SmarterStats Enterprise Edition Hybrid
This configuration demonstrates the power and flexibility of SmarterStats in its ability to import and provide website statistics from many different sources.
System Recommendations
The authors recommend the following hardware for SmarterStats Enterprise high-volume networks with multiple data collection methods:
MRS
- Windows Server 2008 R2 64-bit or higher
- 1 GB RAM
- 200 MB hard disk space
- IIS 7 or higher
Collector Servers
- 4 GB RAM
- 1/5 of the total disk space that would be required to store the raw LOG formats
- Microsoft .NET 4.5 Framework (including all applicable service packs and/or patches)
- Windows Server 2008 R2 64-bit or higher
Web Servers Using Remote Agents
- 4 GB RAM
- 1/5 of the total disk space that would be required to store the raw LOG formats
- Microsoft .NET 4.5 Framework (including all applicable service packs and/or patches)

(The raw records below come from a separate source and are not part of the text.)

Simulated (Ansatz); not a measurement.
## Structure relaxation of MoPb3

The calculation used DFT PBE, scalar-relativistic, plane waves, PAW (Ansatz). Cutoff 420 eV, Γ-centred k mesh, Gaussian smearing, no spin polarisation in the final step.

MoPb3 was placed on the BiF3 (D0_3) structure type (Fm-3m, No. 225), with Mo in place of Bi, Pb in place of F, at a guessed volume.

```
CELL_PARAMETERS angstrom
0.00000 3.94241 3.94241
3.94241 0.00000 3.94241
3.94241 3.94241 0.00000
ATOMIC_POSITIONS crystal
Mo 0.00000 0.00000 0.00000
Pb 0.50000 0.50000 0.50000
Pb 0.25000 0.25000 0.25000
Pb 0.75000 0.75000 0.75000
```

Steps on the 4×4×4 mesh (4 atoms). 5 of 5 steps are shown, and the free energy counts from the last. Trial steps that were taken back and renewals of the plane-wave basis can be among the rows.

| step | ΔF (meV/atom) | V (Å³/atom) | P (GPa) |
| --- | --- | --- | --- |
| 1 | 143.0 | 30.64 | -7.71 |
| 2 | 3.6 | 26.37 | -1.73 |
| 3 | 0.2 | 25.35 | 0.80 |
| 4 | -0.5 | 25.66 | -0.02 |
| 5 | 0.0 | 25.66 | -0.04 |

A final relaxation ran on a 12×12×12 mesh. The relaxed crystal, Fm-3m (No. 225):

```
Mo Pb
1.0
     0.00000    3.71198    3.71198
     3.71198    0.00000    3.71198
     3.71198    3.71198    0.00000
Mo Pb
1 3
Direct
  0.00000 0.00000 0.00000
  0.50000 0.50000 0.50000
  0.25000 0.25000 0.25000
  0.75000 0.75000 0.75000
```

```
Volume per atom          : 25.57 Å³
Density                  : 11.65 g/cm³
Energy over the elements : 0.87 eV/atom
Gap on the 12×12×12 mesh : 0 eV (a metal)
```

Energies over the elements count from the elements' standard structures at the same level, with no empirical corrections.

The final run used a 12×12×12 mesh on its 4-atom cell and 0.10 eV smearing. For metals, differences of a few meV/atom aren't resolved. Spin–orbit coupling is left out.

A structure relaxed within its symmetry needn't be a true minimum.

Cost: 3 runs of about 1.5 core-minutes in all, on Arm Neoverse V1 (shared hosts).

- Windows Server 2008 R2 64-bit or higher
Note: For ease of installation on Web servers and collectors, an automatable setup package containing just the remote service is available as a separate download.
Load-balanced Websites (Clustering) for High Traffic Websites
A load-balanced (clustered) website is one in which a single website is distributed across more than one server. Another common term for this type of structure is "Web farm". This technique is utilized by very high-volume websites, websites that have particularly high up-time requirements, and/or other mission-critical functions that require fail-over resilience exceeding the norm.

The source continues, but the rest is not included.